Francois and the Atlas Mountains – Piano Ombre
"Piano Ombre"
Listening to Francois and the Atlas Mountains’ new Piano Ombre fills me with dread – especially about halfway through the album. Not because the album is an unrelenting downer or replete with morbid preoccupation, but because I cannot cope with how quickly it all seems to come and go. The album, that is.
Let’s start at the last song, “Bien Sur” which closes the album on the highest note possible. Pianos, violins, and coursing synthesizer glitches calmly cresendo like a sunrise, Francois’s voice a sustained sigh, and the song is lifted like a ball of sonic warmth until it reaches a state of blinding pan-sensation. It is such a high note, and yet when it’s gone it’s gone. All that’s left is a desire for more: more time with this album, another album, more of this moment within this song.

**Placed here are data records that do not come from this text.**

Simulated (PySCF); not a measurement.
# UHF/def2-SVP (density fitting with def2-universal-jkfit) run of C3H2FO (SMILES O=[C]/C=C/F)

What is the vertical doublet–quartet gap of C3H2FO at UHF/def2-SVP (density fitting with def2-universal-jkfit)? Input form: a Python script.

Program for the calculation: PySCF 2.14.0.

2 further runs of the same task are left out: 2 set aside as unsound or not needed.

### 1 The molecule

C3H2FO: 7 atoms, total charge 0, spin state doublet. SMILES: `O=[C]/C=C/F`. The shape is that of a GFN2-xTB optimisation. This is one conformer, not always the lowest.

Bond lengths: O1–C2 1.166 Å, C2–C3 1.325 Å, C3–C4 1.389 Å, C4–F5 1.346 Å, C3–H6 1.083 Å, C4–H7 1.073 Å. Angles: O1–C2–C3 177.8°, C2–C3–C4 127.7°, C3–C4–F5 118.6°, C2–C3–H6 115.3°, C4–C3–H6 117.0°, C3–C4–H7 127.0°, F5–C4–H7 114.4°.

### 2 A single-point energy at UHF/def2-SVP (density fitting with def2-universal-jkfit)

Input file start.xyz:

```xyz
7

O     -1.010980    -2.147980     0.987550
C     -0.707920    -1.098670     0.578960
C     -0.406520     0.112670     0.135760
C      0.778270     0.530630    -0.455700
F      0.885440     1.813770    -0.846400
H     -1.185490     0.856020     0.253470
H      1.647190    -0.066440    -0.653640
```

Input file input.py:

It gets to be such that the aforementioned dread felt halfway through the album, on the equally wrenching “La Vie Dur,” is sort of its own mid-life crisis. It’s that end coda in particular–after some foreplay from an emotionally-candid-sounding Francois and a playfully-childlike rhythm concoction – which grips tightly and instills a deep, unshakeable obsession with the sweetness of all that melodic decadence. With each new listen, it starts to resemble that memory-feeling of the first time you drank Coca-Cola as a kid.
It has to be with the lack of inhibition and straightforwardness of a child that Francois and the Atlas Mountains music is described, as is how it seems to be produced. On their third album, yes, disco and synthesizers do appear (lead single “La Verite” is the record’s most accessible and danceable track, though it does exist as a sort of party-of-one), but they don’t replace the band’s knack for a well-conceived, organically-derived, and profoundly beautiful melody, and Francois’ ability to sound so utterly human—his most obvious strong suit.
While some indie rock bands might ditch the pianos and acoustics to revel in the gimmicks of success, and how unexpected fame might somehow be Reflekted in their work as more of a distraction, Francois and the Atlas Mountains seem more keen on sharpening their spearheads and continuing to evoke genuine emotion with the tools they were given. Rather than diving headfirst into a world of electronica to stave off any perceived obsolescence, Francois and the gang lay out every utensil in their arsenal and tastefully arrange them into an impressionistic portrait of whatever slice of life each given song is trying to depict.
“Summer of the Heart” lays out a lyrical image as cool and serene as the melody provides for. Aquatic textures chirp and squeal; sonar blips, whale songs, and other ecosystems provided by keyboards and nuances of bass and percussion; guitars accounting for both the ocean and its contents; Francois sings, “Hours to dive/Muddy waters/Swimmers wonder/What’s beneath?/After swimming/Drinking slowly/Coco-water/ From a straw.” The fact that the song is one of the few in English appearing on the album matters not, as the sensual, French-accented delivery of the lyrics and technicolor melody provide enough context clues to paint a seascape like an extra storyboard from The Life Aquatic with Steve Zissou.
So sadly as too the warmer seasons must be bid adieu, Piano Ombre must as well. It’s not that the album is particularly any shorter than any other album – clocking in at around 40 minutes – it’s that it’s so tightly-packed with such consistently good content and is so musically pithy, that you just can’t ever really get enough out of it. And Francois and the Atlas Mountains are just so dutiful about their songcraft, and so refreshingly un-ostentatious, that they don’t milk their own lack of ideas for all they’re worth (and for how long). Instead, they introduce you to people and places you’ll never meet or see again, but who you want to know forever. These little introductions are worth your while.